Normally, to
interact with the outside world (files, network, etc) from
assembly language, you just call an existing function, usually the
exact same function you'd call from C or C++. But sometimes,
such as when you're implementing a C library, when there
is no C library call to access the functionality you need, or when
your code needs to operate behind enemy lines, you want to talk to
the OS kernel directly.
There's a
special x86 instruction to do this called "int", short for
interrupt. More generally, an "interrupt" is a hardware
feature where the CPU saves what it was doing and does something
else for a while. For example, every time a packet arrives
from the network, the network card will interrupt the CPU, so some
low-level operating system code can look at the packet and decide
if it should keep running the current program, or switch to some
new program (such as the web browser, or a network server).

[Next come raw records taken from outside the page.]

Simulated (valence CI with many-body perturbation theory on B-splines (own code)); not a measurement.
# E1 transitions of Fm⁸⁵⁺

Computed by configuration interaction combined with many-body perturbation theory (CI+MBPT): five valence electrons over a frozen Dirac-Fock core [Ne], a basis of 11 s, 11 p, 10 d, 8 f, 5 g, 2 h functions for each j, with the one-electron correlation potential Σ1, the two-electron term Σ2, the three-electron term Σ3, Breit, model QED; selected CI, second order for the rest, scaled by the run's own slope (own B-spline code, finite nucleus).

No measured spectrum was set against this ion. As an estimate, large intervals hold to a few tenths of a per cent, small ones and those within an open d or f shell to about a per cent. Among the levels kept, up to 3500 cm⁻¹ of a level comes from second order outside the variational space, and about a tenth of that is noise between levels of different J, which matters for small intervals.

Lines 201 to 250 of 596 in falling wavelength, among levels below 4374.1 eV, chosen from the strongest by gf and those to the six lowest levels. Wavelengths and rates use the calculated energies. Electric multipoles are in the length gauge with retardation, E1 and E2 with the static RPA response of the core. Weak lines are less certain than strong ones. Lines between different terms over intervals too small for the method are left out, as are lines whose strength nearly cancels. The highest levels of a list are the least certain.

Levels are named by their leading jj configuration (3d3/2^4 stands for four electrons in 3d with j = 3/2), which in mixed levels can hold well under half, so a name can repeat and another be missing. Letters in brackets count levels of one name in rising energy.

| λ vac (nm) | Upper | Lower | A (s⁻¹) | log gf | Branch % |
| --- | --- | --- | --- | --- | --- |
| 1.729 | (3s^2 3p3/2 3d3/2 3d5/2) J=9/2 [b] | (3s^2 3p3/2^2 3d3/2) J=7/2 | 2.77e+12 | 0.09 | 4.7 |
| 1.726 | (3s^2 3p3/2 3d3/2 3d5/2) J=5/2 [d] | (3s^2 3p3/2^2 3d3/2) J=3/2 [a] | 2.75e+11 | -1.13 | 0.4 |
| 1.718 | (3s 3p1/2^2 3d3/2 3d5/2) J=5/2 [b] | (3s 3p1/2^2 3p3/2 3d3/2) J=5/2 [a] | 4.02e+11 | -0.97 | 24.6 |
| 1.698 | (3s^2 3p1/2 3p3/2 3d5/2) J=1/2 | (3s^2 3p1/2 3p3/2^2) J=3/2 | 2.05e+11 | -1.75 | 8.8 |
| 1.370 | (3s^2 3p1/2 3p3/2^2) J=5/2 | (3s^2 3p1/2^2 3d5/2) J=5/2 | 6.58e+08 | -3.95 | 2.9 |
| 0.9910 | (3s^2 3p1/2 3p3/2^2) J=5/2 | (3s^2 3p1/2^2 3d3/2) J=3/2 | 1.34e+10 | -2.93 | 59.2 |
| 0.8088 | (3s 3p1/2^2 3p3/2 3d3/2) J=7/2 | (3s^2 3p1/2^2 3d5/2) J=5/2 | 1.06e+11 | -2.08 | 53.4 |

Handling interrupts is the central responsibility of the operating
system.
On Linux, your software can talk directly to the OS by loading up
values into registers then calling "int 0x80". Register rax
describes what to do (open a file, write data, etc), called the
"syscall number". The registers rbx, rcx, rdx, rsi, and rdi
have the parameters describing how to do it. This
register-based parameter passing is similar to how we call
functions in 64-bit x86, but using different register numbers, and
the Linux kernel allows the use of this convention both in 32 and
64 bit mode.
The operating system allows you to perform a wide variety of almost magical features. For example, Linux syscall number 2 is "fork", which creates a complete duplicate of your process.
; System call numbers are listed in "asm/unistd.h" mov rax,2 ; the system call number of "fork" int 0x80 ; Issue "fork" system call (Linux 32-bit interface) ret
The return value comes back in rax. If it's negative, that indicates an error, which are listed in errno.h.
Konstantin Boldyshev has a good writeup and examples of Linux, BSD, and BeOS x86 syscalls, and a list of common Linux syscalls. The full list of Linux syscalls is in /usr/include/asm/unistd_32.h. Here's a netrun-friendly version of his Linux example:
push rbx ; <- we'll be using ebx below
; System calls are listed in "asm/unistd.h"
mov rax,4 ; the system call number of "write".
mov rbx,1 ; first parameter: 1, the stdout file descriptor
mov rcx,myStr ; data to write
mov rdx,3 ; bytes to write
int 0x80 ; Issue the system call
pop rbx ; <- restore ebx to its old value
ret
section .data
myStr:
db "Yo",0xa
This same "int
0x80" approach works on both 32-bit or 64-bit Linux systems, *BUT*
since the above is a 32-bit interface, any parameters you pass
need to fit in 32 bits. In particular, if you have a pointer
to some data on the stack, the pointer (0x7fffffffbcde or
something) is too big to fit, so you get "bad address" errors
(EFAULT, error -14).
On a 64-bit Linux machine, there's a second 64-bit and
marginally faster way to make system calls using a *different*
list of syscall numbers under /usr/include/asm/unistd_64.h.
Like the 32-bit version, the system call number is passed in rax,
but the parameters are in rdi, rsi, rdx, r10, r8, r9, somewhat
like a function call but with slightly different registers!
Instead of "int 0x80", for this interface you use the new
instruction "syscall". The return is still in rax.
; "sysenter" instruction call numbers are listed in "asm/unistd_64.h"
mov rax,1 ; the (new) system call number of "write".
mov rdi,1 ; first parameter: 1, the stdout file descriptor
mov rsi,myStr ; data to write
mov rdx,3 ; bytes to write
syscall ; Issue the system call
; leave syscall's return value in rax
ret
section .data
myStr:
db "Yo",0xa
section .text
Other operating systems such as BSD UNIX store syscall parameters on the stack, like the 32-bit x86 function call interface.
In ancient 16-bit DOS mode, you access DOS functionality via INT 0x21, with the equivalent of a system call number in register AH.
In a PC BIOS
boot block, you can access BIOS functionality via several
interrupts, including INT 0x10 for screen access, or INT 0x13 for disk
access.
On modern
32-bit Windows, you use the
sysenter instruction, with the system call number in eax.
Older pre-XP windows used interrupt 0x2E.